Ken Stein Addresses Israel’s Protests of Judicial Overhaul

Ken Stein Addresses Israel’s Protests of Judicial Overhaul

Held at Congregation Beth Tefillah, the program may have been the first community event specifically covering the civil crisis in Israel.

Ken Stein spoke to about 50 people in person, and another at least 70 on Zoom, in what may have been the first community program focused on the Israeli government’s attempt to change the country’s judicial system // Photo Credit: Center for Israel Education
Ken Stein spoke to about 50 people in person, and another at least 70 on Zoom, in what may have been the first community program focused on the Israeli government’s attempt to change the country’s judicial system // Photo Credit: Center for Israel Education

In what was most likely the first program open to the Atlanta Jewish community to learn about Israel’s proposed judicial overhaul and its resulting civil uprising, professor Ken Stein of the Center for Israel Education spoke at Congregation Beth Tefillah on March 30.

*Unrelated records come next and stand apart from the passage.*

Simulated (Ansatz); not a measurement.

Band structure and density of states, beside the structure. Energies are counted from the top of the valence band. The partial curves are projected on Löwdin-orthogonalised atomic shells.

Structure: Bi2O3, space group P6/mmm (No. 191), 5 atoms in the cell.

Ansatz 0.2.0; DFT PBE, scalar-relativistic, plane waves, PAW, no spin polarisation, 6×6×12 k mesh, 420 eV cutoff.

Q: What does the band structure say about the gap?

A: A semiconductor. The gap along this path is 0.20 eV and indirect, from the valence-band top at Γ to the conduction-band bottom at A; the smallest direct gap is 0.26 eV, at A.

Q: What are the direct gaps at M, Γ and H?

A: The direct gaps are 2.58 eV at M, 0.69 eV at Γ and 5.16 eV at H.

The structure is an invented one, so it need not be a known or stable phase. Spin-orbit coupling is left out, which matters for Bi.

While maybe 50 people were physically in attendance, easily 70 more watched on Zoom from their homes.

Stein explained the form of governance in Israel and the complicated elements of the proposed legislation that critics contend would severely weaken the judiciary, and supporters say would rebalance the equilibrium between branches of government. The program, which was produced in only one week, was co-sponsored by Beth Tefillah, Stein’s Center for Israel Education, Chabad Israeli Center, The Torah Center Atlanta, and a couple of individuals.

The long-time Emory University professor didn’t mince words in his description of Israeli society in the last 90 days since prime minister Benjamin Netanyahu’s justice minister announced his proposed overhaul of the country’s judicial system, which will put more power in the hands of the coalition government. Comparing the increasingly inclusive group of protesters and their impact on Israel’s economy, military and social cohesiveness to an earthquake, Stein described it as an 8.5 on the Richter scale.

Noting that he is neither a lawyer nor legal historian, Stein said that the struggle between Israel’s legislature, the Knesset, and the country’s Supreme Court is not new. In fact, the “tussling” has been going on for more than two decades. He was clear, however, that he could not predict how it will end up. He explained the composition of the Supreme Court and how the judges are appointed, and squashed the claims that the present court is comprised of “liberal judges.” Indeed, half of the justices were appointed during previous Netanyahu governments. He called the allegation “nonsense.” He also explained the differences between how the justices are chosen in Israel vs. in the U.S.

Supporters of the Netanyahu government’s judicial proposals argue that the Supreme Court has taken power away from the Knesset. But Stein said that, in the last 20 years, only 22 Knesset laws have been overturned by the court. Four of those had to do with asylum seekers and four were concerned with Knesset decisions that had granted greater benefits to the ultra-Orthodox community, such as allowing their youth to avoid military service.

The latter issue was “part of the reason why people went into the streets.”
Stein also countered the claims that the Israeli public has taken a sharp right-wing turn. He said a majority of the body politic sees themselves in the center or center-right. And disputing assertions that Netanyahu won by a huge majority in the last election, Nov. 1, 2022, Stein called it a “close election,” with only a difference of about 50,000 votes out of 4.1 million cast. He contended that the difference may have only been due to the fact that two more left-wing parties failed to join forces before the election, resulting in one party not passing the minimum percentage of the vote to make it into the Knesset.

According to Stein, the anti-judicial overhaul protesters are mostly upset because “they are feeling like something is being pushed down their throats without them having a chance to digest it. People reacted more about the pace,” of the legislative agenda. Indeed, Netanyahu’s government had hoped to pass a number of its judicial legislative bills before the Knesset’s Passover recess and only placed the voting on pause when protesters essentially shut down the country on March 27.

That protest that ballooned overnight on March 26 into the next day had been building, but was spontaneous, after the dismissal of Israel’s defense minister, according to Stein. He also called it the “most important public demonstration” in Israel’s history, comparing it only to the protests that erupted after the massacre of innocent Palestinians in the refugee camps of Sabra and Shatila in Lebanon in 1982.

“Israel’s civil society has been heard from,” he said. “No one has ever seen this before,” referring to Israel Defense Force reservists refusing to show up for duty.

As an historian, Stein didn’t even try to predict what will happen after the Passover and Israeli secular holidays at the end of April. If the Knesset pushes through its proposed changes to the judicial system, and the sitting Supreme Court rules the legislation unconstitutional, “How do you reconcile the two? I don’t have an answer.” He questioned whether Netanyahu will decide if he’s more interested in his legacy, or more concerned with staying out of jail due to the corruption charges he’s fighting in an ongoing trial.

“The next several five or six weeks will be telling,” said Stein, at the end of March. “The last 90 days” have been “truly different in Israeli society.”